Steve Jobs : Movie Review


Steve Jobs (2015) - Movie Poster
In reimagining Walter Isaacson's best-selling biography for the screen, director Danny Boyle (2013's "Trance") and writer Aaron Sorkin (2011's "Moneyball") have been adamant "Steve Jobs" is no conventional biopic. Instead, they have sought to capture the essence of their savvy if temperamental human subject through the microcosmic lens of three of the Apple founder's product launches: the original Macintosh PC in 1984, the NeXT workstation computer in 1988, and the iMac in 1998. This storytelling conceit is structurally shrewd and compact, but also creatively contrived, encapsulating Jobs—his demanding ambition, his professional and interpersonal conflicts, his ultimate redemption—into a trio of extended snapshots, each one set on a single day in his life.
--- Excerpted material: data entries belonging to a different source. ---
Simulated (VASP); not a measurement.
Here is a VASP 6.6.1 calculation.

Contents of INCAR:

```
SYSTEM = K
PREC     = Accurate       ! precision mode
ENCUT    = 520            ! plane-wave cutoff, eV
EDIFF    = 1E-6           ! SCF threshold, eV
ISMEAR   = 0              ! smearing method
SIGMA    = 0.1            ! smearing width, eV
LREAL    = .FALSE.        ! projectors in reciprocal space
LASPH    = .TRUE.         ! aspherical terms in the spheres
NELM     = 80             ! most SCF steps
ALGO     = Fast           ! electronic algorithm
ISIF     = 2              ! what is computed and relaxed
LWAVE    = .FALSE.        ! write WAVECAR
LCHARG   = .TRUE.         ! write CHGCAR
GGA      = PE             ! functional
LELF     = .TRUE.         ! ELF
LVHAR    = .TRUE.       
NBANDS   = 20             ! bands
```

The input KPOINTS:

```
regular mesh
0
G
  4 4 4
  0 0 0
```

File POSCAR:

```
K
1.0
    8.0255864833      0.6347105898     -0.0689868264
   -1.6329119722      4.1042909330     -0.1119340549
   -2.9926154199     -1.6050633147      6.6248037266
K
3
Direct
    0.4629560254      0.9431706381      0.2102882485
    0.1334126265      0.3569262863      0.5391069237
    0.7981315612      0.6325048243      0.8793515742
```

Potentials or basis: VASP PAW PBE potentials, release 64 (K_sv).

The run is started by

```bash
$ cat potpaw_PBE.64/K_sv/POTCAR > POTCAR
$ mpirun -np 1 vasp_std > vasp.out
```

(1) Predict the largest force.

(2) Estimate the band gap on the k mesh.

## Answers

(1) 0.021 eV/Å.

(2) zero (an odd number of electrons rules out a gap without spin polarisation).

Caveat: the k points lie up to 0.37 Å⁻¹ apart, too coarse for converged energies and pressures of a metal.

A chamber piece driven by Sorkin's fastidious, rat-a-tat dialogue, "Steve Jobs" demands attention if not one's full emotional understanding of the title character. He is portrayed as a forward-thinking visionary, a man of ideas driven by a specific cadence and ego that helped to make him the success he became. His colleagues—even those who stick by him through the years, like Head of Marketing Joanna Hoffman (Kate Winslet) and Apple co-founder and engineer Steve Wozniak (Seth Rogen)—seem to agree with the unflattering reputation which precedes him. Granted, Jobs publicly denied paternity of daughter Lisa (played at varying ages by Makenzie Moss, Ripley Sobo and Perla Haney-Jardine) in a Time Magazine article, but as the film sees things, he remained a presence in her life and did financially support her and her mother, ex-girlfriend Chrisann Brennan (Katherine Waterston), even as the latter clearly continued taking advantage of him. Jobs' semi-vilification throughout the bulk of the picture doesn't seamlessly match with his actions onscreen, while the pat, tidy atonement he receives during the third act lays on the maudlin manipulation to an overblown degree.